After you’ve slogged through a Tough Mudder or sweated through a week of The Master’s Hammer and Chisel workouts, it’s no surprise that you could use a break. The terms “rest” and “recovery” are often used interchangeably when in reference to exercise, and while they’re similar — rest is a component of recovery in the same way REM is a part of sleep — they are not the same thing at all.
“You don’t need to be a couch potato on your rest days,” says Beachbody’s Fitness and Nutrition Content Manager Trevor Thieme. “You can still do your daily activities, such as running errands, but you should avoid performing vigorous activity or exercise that gets the blood pumping — and that may include something like strenuous yard work.” (Because that “the dog ate the rake” excuse only works…well, never.)
The objective of a rest day is to boost mental and physical recharging. “Recovery” is the overarching process. It occurs while you rest and provide the body adequate time to replace and rebuild what’s been lost — tissue, fluids, your dignity…all of it.
What Is the Difference Between a Rest Day and an Active Recovery Day?
How much rest the human body requires varies from person to person and hinges on numerous factors such as sleep, age, and fitness level. “You should place more emphasis on sleep during rest days,” says Thieme. “It’s such an important part of the recovery process because it helps muscles repair, recover, and grow stronger.” To that end, our experts recommend getting more than seven hours of shut-eye per night.
Then there are “active recovery” days. On these days, Thieme explains, “you remain active, but use less intensity than you would during a regular workout. If you’re a runner training for a 10K, an active recovery day might involve cross-training, a bike ride, or running at a less intense, conversational pace. You’re not looking to directly enhance strength, power, or athleticism; instead, active recovery will indirectly promote all of those things by getting blood flowing to muscles to enhance and accelerate the recovery process.”
The Benefits of Dynamic Stretching and Foam Rolling
Two key things that help you on both rest days and active recovery days are dynamic (moving) stretches and foam rolling.
Dynamic or active stretches are typically done pre-workout and may include butt kicks, walking lunges, shoulder circles, arm swings, shin taps. All movements should be completed with low intensity. The intention is to get you to break a sweat without venturing into “well now I’m completely drenched” territory. By the end of your warm-up, you should have plenty of energy to exert during working sets.

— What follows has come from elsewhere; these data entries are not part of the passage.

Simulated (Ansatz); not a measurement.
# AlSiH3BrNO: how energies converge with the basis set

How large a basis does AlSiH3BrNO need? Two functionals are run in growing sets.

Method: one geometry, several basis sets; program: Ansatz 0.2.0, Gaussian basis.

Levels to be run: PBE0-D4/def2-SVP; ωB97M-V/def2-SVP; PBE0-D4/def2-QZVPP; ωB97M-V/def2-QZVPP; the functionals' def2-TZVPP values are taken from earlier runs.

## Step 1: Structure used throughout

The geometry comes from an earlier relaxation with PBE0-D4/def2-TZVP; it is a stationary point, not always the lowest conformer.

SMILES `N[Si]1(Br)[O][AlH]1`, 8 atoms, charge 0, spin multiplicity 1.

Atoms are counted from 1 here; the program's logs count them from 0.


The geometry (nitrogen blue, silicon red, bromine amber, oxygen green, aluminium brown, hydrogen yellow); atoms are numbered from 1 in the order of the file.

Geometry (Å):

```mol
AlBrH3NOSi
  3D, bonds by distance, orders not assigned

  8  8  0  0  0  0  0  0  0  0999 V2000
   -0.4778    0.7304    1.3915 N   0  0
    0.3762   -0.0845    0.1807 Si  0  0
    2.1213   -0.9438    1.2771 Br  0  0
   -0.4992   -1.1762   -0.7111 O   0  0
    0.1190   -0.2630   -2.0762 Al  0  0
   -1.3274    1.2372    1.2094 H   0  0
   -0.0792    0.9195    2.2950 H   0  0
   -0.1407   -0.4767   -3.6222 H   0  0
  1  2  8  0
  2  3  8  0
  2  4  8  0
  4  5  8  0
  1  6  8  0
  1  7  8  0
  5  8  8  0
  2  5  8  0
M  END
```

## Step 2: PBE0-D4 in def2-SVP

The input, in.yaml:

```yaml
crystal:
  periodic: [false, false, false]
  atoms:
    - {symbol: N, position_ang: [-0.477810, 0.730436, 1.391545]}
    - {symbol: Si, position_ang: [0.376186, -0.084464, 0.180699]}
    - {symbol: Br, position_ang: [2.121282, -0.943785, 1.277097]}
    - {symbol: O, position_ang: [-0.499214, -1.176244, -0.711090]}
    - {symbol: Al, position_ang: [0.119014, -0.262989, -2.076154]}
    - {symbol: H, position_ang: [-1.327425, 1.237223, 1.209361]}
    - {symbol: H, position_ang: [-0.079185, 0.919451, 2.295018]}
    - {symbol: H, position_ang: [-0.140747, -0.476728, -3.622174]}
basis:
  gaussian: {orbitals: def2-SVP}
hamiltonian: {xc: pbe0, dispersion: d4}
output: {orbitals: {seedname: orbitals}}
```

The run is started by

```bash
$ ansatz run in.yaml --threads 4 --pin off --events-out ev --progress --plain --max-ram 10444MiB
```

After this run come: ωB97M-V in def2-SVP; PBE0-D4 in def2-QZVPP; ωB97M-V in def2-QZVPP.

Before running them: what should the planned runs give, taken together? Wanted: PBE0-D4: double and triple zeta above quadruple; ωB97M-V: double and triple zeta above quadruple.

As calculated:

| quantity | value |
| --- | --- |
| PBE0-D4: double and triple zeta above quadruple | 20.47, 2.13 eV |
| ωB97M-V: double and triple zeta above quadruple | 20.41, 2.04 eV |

Foam rolling, also called self-myofascial release, is a form of self-massage that “helps release tension in muscle and connective tissue, among other benefits,” Thieme says.
Both activities can increase blood flow, range of motion, and improve athletic performance. Foam rolling has also been shown to reduce muscle soreness. A 2015 study published in the Journal of Athletic Training concluded that foam rolling produced a medium to large benefit for reducing the effects of delayed onset muscle soreness (DOMS) compared to subjects who did not roll.
Listen to Your Body to Determine Your Active Recovery Needs
Another factor that can impact recovery is your inability to keep your ego or competitive nature in check during rest days or active recovery workouts. “For many exercisers, keeping it dialed back — especially on active recovery days — can be a quite a challenge,” Thieme says. “For some athletes, that competitive instinct kicks in and suddenly the pace picks up.”
So, when your body’s begging for rest or recovery with stretching or gentler cross-training methods like the foam roller, respectfully provide it with what it needs to heal, rebuild and recharge.